I enjoyed immensely the fairy and folk music tale “Wylding Hall” by Elizabeth Hand. It wasn’t the fae that sparked my brain, though well done it was. It was the folk side of it. It was the kids making music side of it. One section, a character mentions the way record albums used to be. When these discs of vinyl came out in stores, they were objects of genuine excitement. At the isolated towns and communities, record stores would receive these shipments of discs from far away, and place them out on shelves. Excited teenagers gobbled them up, and ran to friends’ houses to play new records on turntables, over and over again, dancing and sharing over music. I do not recall ever having an experience like this outside of video games, in my youth, and I played music and made music and even toured with a drum corps for a while, presumably, because I loved music. I never rushed to a friend’s house with the latest CD, or had anyone rush to my house to share a CD. Perhaps certain video games had that communal effect on us – Street Fighter II, perhaps – but I feel a genuine sense of sudden shifts in culture because when I talk to the students at the community college about their lives outside of college, I am often struck by how I couldn’t imagine any of them doing that thing that people used to do with records just thirty years ago. No one is rushing to their friend’s house with their impulse purchase, celebrating the moment and the excitement and the energy. Video games are mostly on-line. They are mostly played on-line.

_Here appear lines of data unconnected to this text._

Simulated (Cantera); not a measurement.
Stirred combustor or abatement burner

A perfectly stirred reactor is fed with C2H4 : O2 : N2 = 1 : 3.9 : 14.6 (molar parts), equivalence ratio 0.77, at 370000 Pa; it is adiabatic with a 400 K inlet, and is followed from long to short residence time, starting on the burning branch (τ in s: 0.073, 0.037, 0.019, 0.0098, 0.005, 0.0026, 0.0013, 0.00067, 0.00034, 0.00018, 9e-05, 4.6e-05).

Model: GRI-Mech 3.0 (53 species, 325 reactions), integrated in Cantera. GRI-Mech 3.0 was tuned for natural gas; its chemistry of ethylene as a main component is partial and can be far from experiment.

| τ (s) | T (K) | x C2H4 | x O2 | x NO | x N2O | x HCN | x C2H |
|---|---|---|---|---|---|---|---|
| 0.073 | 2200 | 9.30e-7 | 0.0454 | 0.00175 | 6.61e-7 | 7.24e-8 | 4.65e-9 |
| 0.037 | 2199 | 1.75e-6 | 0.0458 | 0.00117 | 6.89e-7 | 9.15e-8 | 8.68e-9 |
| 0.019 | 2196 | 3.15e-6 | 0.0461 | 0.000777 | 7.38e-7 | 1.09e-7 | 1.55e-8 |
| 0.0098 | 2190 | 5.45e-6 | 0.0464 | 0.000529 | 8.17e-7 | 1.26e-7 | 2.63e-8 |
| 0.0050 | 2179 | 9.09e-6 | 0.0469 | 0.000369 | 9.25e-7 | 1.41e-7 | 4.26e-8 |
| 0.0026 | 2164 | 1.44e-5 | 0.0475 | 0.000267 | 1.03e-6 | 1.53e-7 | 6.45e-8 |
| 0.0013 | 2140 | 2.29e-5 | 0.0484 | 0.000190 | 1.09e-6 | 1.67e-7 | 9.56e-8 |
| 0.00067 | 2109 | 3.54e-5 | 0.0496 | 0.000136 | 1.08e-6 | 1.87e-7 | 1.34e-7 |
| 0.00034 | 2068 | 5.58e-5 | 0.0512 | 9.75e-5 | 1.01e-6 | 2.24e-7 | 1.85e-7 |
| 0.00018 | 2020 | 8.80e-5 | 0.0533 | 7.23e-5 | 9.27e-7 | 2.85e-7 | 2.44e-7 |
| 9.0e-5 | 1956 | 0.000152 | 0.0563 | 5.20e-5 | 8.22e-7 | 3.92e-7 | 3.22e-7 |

Perhaps movies, in theatres, have this effect sometimes. People line up together, with their friends and lovers, to see the latest film. But that involves leaving the home, going out into the public sphere. Series television can be watched in groups, but more often they are talked about in groups, while everyone watches from their own private cyclops. Bingewatching is what is done, now. Whole series are released at once to the web, and people pound their eyeballs against it as if they are reading Harry Potter books. They do this miserable immolation of their eyeballs alone, mostly, or just with family who are already in the home.
What feels revolutionary, anymore? Where did that energy of music go? What do people do that makes them excited to share with their friends?
Even when I was young, I can’t think of anything that made me feel that. Communal experiences were communal. Home experiences were private, mostly. I’d go to a concert with friends and feel a communal excitement, but I’d never take a CD to a friends’ house to share this music with them, and nothing more, but just listen to the music and talk about the music and repeat the music and feel like something amazing was happening, something amazing was about to happen.
The magic of music, in Wylding Hall, this pulsating energy of possibility and youth and revolution made me pine for a world in the same way that Julian pined for a world. Julian longed for mysticism and spells and the ancient, hidden knowledge – what other characters called “Aleister Crowley shit”. I pined for the long summer energy and spirit, where someone would buy a record with so much excitement – where art was so important that it had to be shared immediately and run to your friends’ houses and share it all, because something amazing was going to happen. The magic came in the song, and the whole society shifted into an open, liberated, liberal culture, with these spells that carried hippies and punks and all those rebel yowls into the bedrooms and homes, where the spell was cast on a generation. I wish I lived that kind of youth, in my lonely suburb. I wish I lived the kind of youth where we thought the world would change with a brand new song.